You are viewing a plain text version of this content. The canonical link for it is here.

Posted to java-user@lucene.apache.org by Scott Smith <ss...@mainstreamdata.com> on 2011/09/22 02:17:27 UTC

MoreLikeThis Interface changes

I'm updating my lucene code from 3.0 to 3.4.  There's a change in the MLT interface I'm confused about.  I used the MLT.like(InputStream) method.  It now appears I should change to the MLT.like(InputStreamReader, fieldname) method.  Easy enough to create an InputStreamReader from an InputStream.
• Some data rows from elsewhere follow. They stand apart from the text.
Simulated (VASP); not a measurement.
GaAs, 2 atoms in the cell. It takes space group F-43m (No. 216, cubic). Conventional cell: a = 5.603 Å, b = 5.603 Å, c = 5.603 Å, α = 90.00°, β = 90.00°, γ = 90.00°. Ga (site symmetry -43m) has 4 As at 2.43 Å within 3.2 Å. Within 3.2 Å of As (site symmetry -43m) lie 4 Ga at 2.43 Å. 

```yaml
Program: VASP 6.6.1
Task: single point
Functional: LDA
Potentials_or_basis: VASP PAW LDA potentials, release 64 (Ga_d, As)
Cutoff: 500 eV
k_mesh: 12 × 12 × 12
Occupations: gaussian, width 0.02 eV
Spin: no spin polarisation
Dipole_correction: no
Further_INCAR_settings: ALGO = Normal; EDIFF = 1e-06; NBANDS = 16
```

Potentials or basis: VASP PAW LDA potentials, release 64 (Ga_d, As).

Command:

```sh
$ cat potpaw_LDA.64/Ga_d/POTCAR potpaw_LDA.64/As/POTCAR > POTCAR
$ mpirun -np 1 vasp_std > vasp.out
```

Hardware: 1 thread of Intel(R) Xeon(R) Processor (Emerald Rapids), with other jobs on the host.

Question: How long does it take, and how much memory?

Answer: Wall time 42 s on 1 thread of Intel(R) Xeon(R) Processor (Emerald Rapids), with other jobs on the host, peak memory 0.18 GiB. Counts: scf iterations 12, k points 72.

So, my question is regarding the addition of the fieldname parameter.  There's also a call called MLT.setFieldNames(String[]).  This would seem to be redundant except the setFieldNames() allows you to specify multiple fields and like() doesn't.  Am I allowed to specify null as the fieldname in like() (documentation doesn't say you can).  It seems like you shouldn't need to do both.  But there's a difference in functionality between the two (since one allows multiple fields and the other doesn't).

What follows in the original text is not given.